On December 16th, 2020 the last widow of a Civil War veteran passed away, her name was Helen Jackson. This closes the chapter of the American Civil War. This chapter was one of immense struggle and strife, one where brothers fought against each other, as well as the bloodiest conflict for America to this day. With her death, the last person who fought in this war as well as everyone married to them have all passed on. Earlier on May 31st of the same year the last recipient of a civil war pension, Irene Triplett, died.

This isn’t the only chapter that has closed in recent years, however. On March 14th, 2019 Celestine Trott the last widow of a WW1 veteran passed away. The last WW1 veteran themselves was Florence Green who died on February 4th, 2012. As such world war one is going the same route and in many ways has gone there.

The question I’m sure some of you might be asking right now is probably why we should care, after all, World War One was a hundred years ago and the Civil War was even longer. One might also ask these same questions when considering how many casualties both of them had with 116,516 thousand American casualties in World War One and the Civil War with a much larger bloodbath at 620,000.

To answer this simply, it is to remember the legacy they left us. To understand that freedom while freeing us, isn’t free itself. In order to end slavery and reunite ourselves as a nation we had to pay a cost of hundreds of thousands. In order to get through World War One we had to pay the cost of over a hundred thousand and many more in injuries.

The two lessons here are blatant. One is of the struggle and horrors of war. In the words of William T. Sherman, “It is only those who have neither fired a shot nor heard the shrieks and groans of the wounded who cry aloud for blood, more vengeance, more desolation. War is hell.” Beyond this discription is nothing I can add, never having fought in war.

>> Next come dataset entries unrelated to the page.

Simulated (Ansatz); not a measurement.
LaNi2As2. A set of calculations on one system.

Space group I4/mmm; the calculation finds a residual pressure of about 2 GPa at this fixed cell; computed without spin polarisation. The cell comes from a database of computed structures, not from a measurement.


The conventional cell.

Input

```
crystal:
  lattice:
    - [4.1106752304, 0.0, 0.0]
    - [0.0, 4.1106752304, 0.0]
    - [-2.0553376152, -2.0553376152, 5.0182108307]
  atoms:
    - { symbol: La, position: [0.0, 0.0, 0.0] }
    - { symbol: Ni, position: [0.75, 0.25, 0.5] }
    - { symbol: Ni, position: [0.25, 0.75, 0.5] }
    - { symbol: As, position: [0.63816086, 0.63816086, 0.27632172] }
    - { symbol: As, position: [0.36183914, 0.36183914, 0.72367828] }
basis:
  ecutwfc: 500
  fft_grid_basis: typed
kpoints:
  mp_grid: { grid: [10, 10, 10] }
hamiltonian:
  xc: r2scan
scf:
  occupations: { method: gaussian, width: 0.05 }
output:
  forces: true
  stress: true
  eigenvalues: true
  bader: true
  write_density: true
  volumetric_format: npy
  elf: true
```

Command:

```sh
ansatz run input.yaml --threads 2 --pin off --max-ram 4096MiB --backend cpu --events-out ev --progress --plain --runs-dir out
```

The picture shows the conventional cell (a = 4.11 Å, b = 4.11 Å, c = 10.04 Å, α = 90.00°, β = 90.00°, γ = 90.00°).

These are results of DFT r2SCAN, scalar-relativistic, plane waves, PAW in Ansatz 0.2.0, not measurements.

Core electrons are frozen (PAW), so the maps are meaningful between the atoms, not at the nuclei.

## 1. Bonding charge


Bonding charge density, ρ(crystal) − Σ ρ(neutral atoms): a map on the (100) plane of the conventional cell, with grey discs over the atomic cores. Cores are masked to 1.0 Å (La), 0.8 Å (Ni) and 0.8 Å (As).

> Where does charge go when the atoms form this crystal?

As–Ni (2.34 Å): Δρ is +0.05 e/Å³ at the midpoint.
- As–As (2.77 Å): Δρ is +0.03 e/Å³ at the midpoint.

But as I said, there were two lessons, the other is to learn the value of why so many people willingly went through all those horrors, and that is what they defend. In the worlds of Faramir in The Two Towers, “War must be, while we defend our lives against a destroyer who would devour all; but I do not love the bright sword for its sharpness, nor the arrow for its swiftness, nor the warrior for his glory. I love only that which they defend.” Now at first, we may be tempted to ask where Tolkien gets the right to say this, that is until we learn that he fought on the front lines of World War One and served again within Britain in World War Two.

So then what do the recent passings of both World War One and the Civil War widows mean? If nothing else, it serves as a reminder to look to the past and at the great cost to us, all that freedom is, and then to do the smart thing and cherish it.